Shawn and I have been getting along for a few weeks now, but today, we were going to go to a local bar and restaurant we can walk to. He was drinking when I got home from work and he had'nt eaten much, so he was drunk. I asked him if he would have something non-alcoholic if we went and he blew up at me. I went into the kitchen to get something to eat, because I said I would not go there with him if he was going to drink more alcohol. He followed me into the kitchen and proceded to punch and slap me and knocked me down. I am now upstairs with my cats, with a lump on my forehead and another on the side of my head. I have work again tomorrow in the AM and will be spending the night on the floor, with my cats !
Get your self together & get out. Call friends, relatives, eat crow if you have to but get out. See if your employer has an employee assistance program. Grab all the funds you can, keep them separate & away from him, & get out. It will only get worse (I have the crooked smile from nerve damage, s broken jaw from a steel toed boot, to prove it).
Hopefully you can leave the cats there while you get yourself healed up and start making a plan. Also, regardless of if you stay or go, I've heard excellent reviews of AlAon (support groups for family friends loved ones of alcohol abusers) and NAMI ( classes for family friends loved ones of persons struggling with mental illness). A outside perspective on the patterns and ruts we all get stuck in, can be life changing. Do you need contact info? What county are you in?
United States, and rural Pennslvania
Get out. Take your cats and sleep on someone else's floor. If you're in New Mexico you can sleep on mine through Friday night (we're moving Saturday). If youre in Washington state you can sleep on it starting Monday the 20th, when we get there.
Get in touch with a woman's shelter and get the fuck out, no matter where you live..
I live in Pennsilvania
Been there, done that, burnt the t-shirt. Get out as soon as you can.
They always apologize or worse "don't remember" the actions the same as you and tell you you're crazy. He knows he was drinking and shouldn't drink more, but didn't want to face that reality, and resented you bringing that truth to light. In his heart he knows you are right, but is too in love with his drinking to honor your good intentions.
Get out of his hold as soon as you are able to safely and securely. That means making it on your own, without him. Cut him out of your life completely.
He needs to know there are consequences for his actions - and only when he realizes what he is losing will he possibly get help for his problem. Don't enable him by making him learn he can get away with what he is doing to you, with no consequences.
Though you are right, it's still not her responsibility to "help him see xyz, consequences...". Ultimately she needs to look out for #1, and if he gets his act together, that's all him. And if he doesn't, that's all him too. She should not even consider how this affects him. This is about her safety, and he's a threat.

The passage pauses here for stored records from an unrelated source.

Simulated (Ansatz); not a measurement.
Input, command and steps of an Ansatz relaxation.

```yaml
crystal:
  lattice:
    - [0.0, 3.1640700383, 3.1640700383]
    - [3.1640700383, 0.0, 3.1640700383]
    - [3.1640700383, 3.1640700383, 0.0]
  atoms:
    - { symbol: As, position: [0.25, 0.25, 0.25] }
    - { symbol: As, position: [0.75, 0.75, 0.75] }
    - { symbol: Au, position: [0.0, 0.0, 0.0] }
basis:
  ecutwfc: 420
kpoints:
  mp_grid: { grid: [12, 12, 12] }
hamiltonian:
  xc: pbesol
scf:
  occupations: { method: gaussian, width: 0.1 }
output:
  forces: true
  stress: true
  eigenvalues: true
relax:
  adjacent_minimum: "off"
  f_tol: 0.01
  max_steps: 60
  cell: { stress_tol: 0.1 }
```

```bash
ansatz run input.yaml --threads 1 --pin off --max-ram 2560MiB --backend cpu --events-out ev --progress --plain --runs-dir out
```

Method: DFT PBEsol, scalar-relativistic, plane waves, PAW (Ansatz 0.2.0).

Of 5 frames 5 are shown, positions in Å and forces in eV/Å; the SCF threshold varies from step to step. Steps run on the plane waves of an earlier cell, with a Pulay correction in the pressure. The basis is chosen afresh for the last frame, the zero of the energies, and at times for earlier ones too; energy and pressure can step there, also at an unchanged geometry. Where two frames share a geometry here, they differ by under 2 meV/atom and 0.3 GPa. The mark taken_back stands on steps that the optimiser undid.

Sorry you are going through that Joan. I'd be planning to leave if I were you. Just ghost him. Find a new job in a new town, sell stuff, save some money to last about 6 months, and then dissapear on him. Tell your family to cut off communication with him. And make some good friends whereever you go. Heck, you got a few right here online!
Sorry for you, I just hope you have decided to leave that monster for good while you were writting, not without the proper visit to the police!
Holy crap I’m so sorry. Please get out, ASAP. Tomorrow he will apologize and promise it will never happen again. Don’t believe him. Get help, get support, most importantly GET OUT.
The group is right. Staying with an abusive alcoholic is never the best solution. I hope you can find housing beyond a women's shelter, but for now that is where to go for help and safety in the meantime. The cats may be something you have to lose to save yourself, but hopefully they can go to a shelter if you call animal control about them should you not have friends who can take them for you.
Whether he was drinking or not, on a full stomach or not, don't make excuses for him. Physical abuse is never acceptable. I grew up in a home that had that on a regular basis and I wish my mother had left him, but she didn't. These are different times where women have more options.
Call cops get him out fast he has a major problem with alcohol dangerous
I live with him, this is his house
@joantheloon let him sober up find another place to stay he will apologize but chances are will happen again
You need to report this asap and leave. Things will only get worse.